Parsing Generic Csv With Beanio
BeanIO provides a simple way to read a csv file whose columns and column datatypes are known at compile time. This may not always be the case at least for some columns.
Use cases
Think of an application for processing data sets. Some columns might be fixed: id, timestamp, data always collected. Others depend on which sensory data is collected. Or consider an import-export function for customizable database application — where users can configure additional fields extending a predefined set.
Approach
A simple approach would be storing each line as simple key-value-pairs, mapping column name to value. However an object with typed fields for already known columns (e.g. timestamps) would be much nicer. Validation and datatype conversion for known columns could be done by the framework during import and only new columns (unknown at compile time) would have to be interpreted later.
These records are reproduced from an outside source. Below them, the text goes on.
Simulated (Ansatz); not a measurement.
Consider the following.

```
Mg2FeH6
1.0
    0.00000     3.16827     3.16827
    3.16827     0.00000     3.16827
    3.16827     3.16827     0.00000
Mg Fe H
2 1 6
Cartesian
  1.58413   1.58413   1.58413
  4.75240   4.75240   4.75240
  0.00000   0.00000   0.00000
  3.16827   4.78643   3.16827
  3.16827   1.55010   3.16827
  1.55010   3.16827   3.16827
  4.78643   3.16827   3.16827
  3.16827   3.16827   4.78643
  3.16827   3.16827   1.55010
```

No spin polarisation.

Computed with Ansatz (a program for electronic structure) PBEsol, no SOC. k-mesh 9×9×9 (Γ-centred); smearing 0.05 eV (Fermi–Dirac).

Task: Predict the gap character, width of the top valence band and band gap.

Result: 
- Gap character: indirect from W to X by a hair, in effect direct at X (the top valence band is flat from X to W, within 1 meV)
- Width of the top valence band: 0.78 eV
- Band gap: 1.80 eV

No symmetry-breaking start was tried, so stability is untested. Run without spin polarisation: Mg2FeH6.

In BeanIO this is possible using typehandlers. The basic idea is to have a class with typed fields for all known columns and a field with a map-like type for the remaining unknown columns, the type handler is then implemented such that it merges or extracts values properly.
Sample project
This project contains an example illustrating this approach. CsvLine
stores the data of a single line, GenericCsvEntries
stores the values of unknown columns from one line. CsvLineFormat
helps creating readers and writers for the csv files. Depending on the column name custom type handlers are added. Each instance of GenericCsvEntriesHandler
is responsible for a particular column.
The two test classes contain example code for reading and writing a csv file.
In the example only string values are stored. If the colums including their types are customizable, the GenericCsvEntriesHandler
could be enhanced to produce typed values.